Question: The temperature coefficient of resistance of a wire is 0.00125 per degree Celsius. At 300K its resis...

Question

The temperature coefficient of resistance of a wire is 0.00125 per degree Celsius. At 300K its resistance is 1 ohm. The resistance of the wire will be 2 ohms at the following temperature:

A) 1127 K

B) 400K

C) 600K

D) 1400K

Answer 1

Solution

Resistance of any substance is linearly proportional to the absolute temperature of that substance. The proportionality coefficient is known as the temperature coefficient of that particular substance and the value of that coefficient varies from substance to substance.

Formula used:

The relationship between resistance and its absolute temperature is:

${R_T} = {R_0}\left( {1 + \alpha \Delta T} \right)$ ……………..(1)

Where,

${R_T}$ is the resistance at absolute temperature $T$ ,

${R_0}$ is the resistance at reference temperature,

$\alpha$ is the temperature coefficient of resistance for the substance,

$\Delta T$ is the temperature difference between reference and T.
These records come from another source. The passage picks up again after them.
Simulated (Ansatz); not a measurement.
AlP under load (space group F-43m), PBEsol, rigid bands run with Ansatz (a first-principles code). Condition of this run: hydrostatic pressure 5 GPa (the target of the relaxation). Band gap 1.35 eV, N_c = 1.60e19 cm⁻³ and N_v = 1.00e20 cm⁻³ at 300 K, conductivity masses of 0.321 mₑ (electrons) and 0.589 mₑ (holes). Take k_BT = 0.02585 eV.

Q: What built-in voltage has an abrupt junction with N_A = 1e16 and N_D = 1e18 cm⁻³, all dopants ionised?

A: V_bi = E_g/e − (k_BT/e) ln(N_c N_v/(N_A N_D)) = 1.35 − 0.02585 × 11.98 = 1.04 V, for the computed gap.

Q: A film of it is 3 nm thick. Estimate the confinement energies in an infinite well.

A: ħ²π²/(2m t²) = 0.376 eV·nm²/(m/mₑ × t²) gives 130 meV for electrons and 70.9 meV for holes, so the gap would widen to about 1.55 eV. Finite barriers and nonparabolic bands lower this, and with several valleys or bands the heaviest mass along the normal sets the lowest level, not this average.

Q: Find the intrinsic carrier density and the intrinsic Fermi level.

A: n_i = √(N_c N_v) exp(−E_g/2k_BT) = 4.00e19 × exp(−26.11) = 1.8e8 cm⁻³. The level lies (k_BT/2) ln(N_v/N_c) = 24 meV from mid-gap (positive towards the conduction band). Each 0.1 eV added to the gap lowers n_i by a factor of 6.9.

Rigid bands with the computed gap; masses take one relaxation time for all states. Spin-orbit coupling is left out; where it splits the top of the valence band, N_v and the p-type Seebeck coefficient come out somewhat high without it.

Complete step by step solution:

Given:

The temperature coefficient of the wire is $\alpha = 0.00125{/^ \circ }C$

Temperature of the wire is ${T_1} = 300K = 27 ^oC$ .

Resistance of the wire at $300K$ is ${R_{{T_1}}} = 1\Omega$ .

Later, resistance of the wire at ${T_2}$ will be ${R_{{T_2}}} = 2\Omega$ .

To find: The temperature of ${T_2}$ when the resistance of the wire will be 2 Ohm.

Step 1:

Using eq.(1) take the ratio of two resistance at two different temperatures ${T_1}$ and ${T_2}$ , then find an expression to get the value of ${T_2}$ as:

$0 ^oC$ is the reference temperature.

$\Delta T\;for\;1\Omega = (T_1 - 0) = T_1$

$\Delta T\;for\;2\Omega = (T_2 - 0) = T_2$

$\dfrac{{{R_{{T_2}}}}}{{{R_{{T_1}}}}} = \dfrac{{{R_0}\left( {1 + \alpha {T_2}} \right)}}{{{R_0}\left( {1 + \alpha {T_1}} \right)}}$

$\Rightarrow {R_{{T_2}}} + \alpha {T_1}{R_{{T_2}}} = {R_{{T_1}}} + \alpha {T_2}{R_{{T_1}}}$

$\Rightarrow \alpha {T_2}{R_{{T_1}}} = ({R_{{T_2}}} - {R_{{T_1}}}) + \alpha {T_1}{R_{{T_2}}}$

$\therefore {T_2} = \dfrac{{({R_{{T_2}}} - {R_{{T_1}}})}}{{\alpha {R_{{T_1}}}}} + \dfrac{{{T_1}{R_{{T_2}}}}}{{{R_{{T_1}}}}}$ ………………. (2)

Step 2:

Now, substitute the values of $\alpha$ , ${T_1}$ , ${R_{{T_1}}}$ , ${R_{{T_2}}}$ in eq.(2) to get the value of ${T_2}$ as:

${T_2} = \dfrac{{\left( {2 - 1} \right)\Omega }}{{0.00125{C^{ - 1}} \times 1\Omega }} + \dfrac{{27 \times 2\Omega }}{{1\Omega }}$

$\therefore {T_2} = \dfrac{1}{{0.00125}} + 54 = 800 + 54 = 854 ^oC = 854 + 273 = 1127K$

The temperature when the resistance will be 2 Ohm is 1127 K. So, option (A) is correct.

Note: There may be a chance of making mistakes by simply dividing the resistance difference ( $1\Omega$ here) by the temperature coefficient ( $\alpha$ ) and adding that to the existing temperature (300 K). But that can’t be done here because the ${R_0}$ term is multiplied with $\alpha$ also (see eq.(1)). So be careful not to make this common mistake.